## Tiled QR operation count

Open forum for general discussions relating to PLASMA.

### Tiled QR operation count

Hi
I need to know the FLOPS count for TILED QR factorization. Below are the figures that I got from your two papers but they are slightly different. Could anyone please guide me which one of these shall I use as a measure of total number of operations for the PLASMA library routines.

DGEQT2: 2b^3
DLARFB: 3b^3
DTSQT2: 10/ 3b^3
DSSRFB: 5b^3

Reference: Parallel Tiled QR Factorization for Multicore Architectures --LAPACK Working Note # 190

SGEQRT: 4/3b^3
SLARFB: 2b^3
STSQRT: 2b^3
SSSRFB: 4b^3

Ref: QR Factorization for the CELL Processor -- LAPACK Working Note 201

Regards,
Gul
gul

Posts: 3
Joined: Mon Apr 18, 2011 5:46 pm

### Re: Tiled QR operation count

Hello Gul,

SGEQRT: 4/3b^3; SLARFB: 2b^3; STSQRT: 2b^3; SSSRFB: 4b^3
(as in LAWN 201).

Historical note: in LAWN 190, we did not use inner blocking. (So you should not the number in LAWN 190 any longer!) Since LAWN 191, we are using inner blocking. The flops count for these kernels with inner blocking are smaller. (So better.) The numbers above assume that b >> i where b is the tile size and i is the inner blocking parameter. (So there are some i b^2 terms that have been removed.)

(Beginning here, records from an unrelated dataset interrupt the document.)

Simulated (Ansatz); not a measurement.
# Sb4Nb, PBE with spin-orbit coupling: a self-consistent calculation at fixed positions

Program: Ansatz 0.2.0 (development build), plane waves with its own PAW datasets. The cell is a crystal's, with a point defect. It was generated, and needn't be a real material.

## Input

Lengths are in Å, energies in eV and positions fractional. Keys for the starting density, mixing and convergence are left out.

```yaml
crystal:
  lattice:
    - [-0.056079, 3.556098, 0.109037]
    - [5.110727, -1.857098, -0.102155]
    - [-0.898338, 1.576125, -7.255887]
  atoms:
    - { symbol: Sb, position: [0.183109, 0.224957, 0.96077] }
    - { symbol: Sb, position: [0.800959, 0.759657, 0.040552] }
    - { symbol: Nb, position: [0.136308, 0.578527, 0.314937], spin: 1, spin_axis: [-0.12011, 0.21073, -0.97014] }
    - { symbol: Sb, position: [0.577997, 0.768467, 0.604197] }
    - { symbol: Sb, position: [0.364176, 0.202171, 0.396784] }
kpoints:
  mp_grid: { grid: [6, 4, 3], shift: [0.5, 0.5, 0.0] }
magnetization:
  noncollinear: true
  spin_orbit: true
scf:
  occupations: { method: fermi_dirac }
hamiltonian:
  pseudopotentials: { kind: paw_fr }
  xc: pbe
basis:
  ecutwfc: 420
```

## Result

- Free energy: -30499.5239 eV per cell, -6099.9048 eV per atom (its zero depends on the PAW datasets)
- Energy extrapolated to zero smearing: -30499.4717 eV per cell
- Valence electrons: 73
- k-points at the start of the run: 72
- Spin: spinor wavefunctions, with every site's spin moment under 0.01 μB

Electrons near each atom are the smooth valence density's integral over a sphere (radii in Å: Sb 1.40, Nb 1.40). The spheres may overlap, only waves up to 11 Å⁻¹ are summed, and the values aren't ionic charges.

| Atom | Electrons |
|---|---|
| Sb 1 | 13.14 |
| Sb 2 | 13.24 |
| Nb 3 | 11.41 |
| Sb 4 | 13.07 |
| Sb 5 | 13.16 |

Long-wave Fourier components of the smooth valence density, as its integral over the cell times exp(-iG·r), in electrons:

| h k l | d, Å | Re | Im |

If you want to take the inner block size (i) into account:
Code: Select all
`GEQRT: 4/3*b^3 + 2* b^2*i - 1/3*b*i^2ORMQRT: 2*b^3+3*b^2*i TSQRT: 2*b^3-1/2*b*i^2+3/2*b^2*i-b*i+b^2TSMQRT: 4*b^3 + b^2*i + 2*b^2`

Note
1) For i << b, you find again the numbers in LAWN 191, 201. For i = b, you find (!!almost!!) the numbers in LAWN 190. I am not going to understand the why I do not get exactly the number in 190.
2) So I am using PLASMA naming convention in the last part.

Cheers,
Julien.
Julien Langou

Posts: 4
Joined: Mon Apr 18, 2011 8:35 pm

### Re: Tiled QR operation count

Thank you very much for the answer.
I'll be grateful to get comments on my following two assumptions (my understanding so far)

1) We can use the same Flop count (SGEQRT: 4/3b^3; SLARFB: 2b^3; STSQRT: 2b^3; SSSRFB: 4b^3) for Tiled LU factorization as well.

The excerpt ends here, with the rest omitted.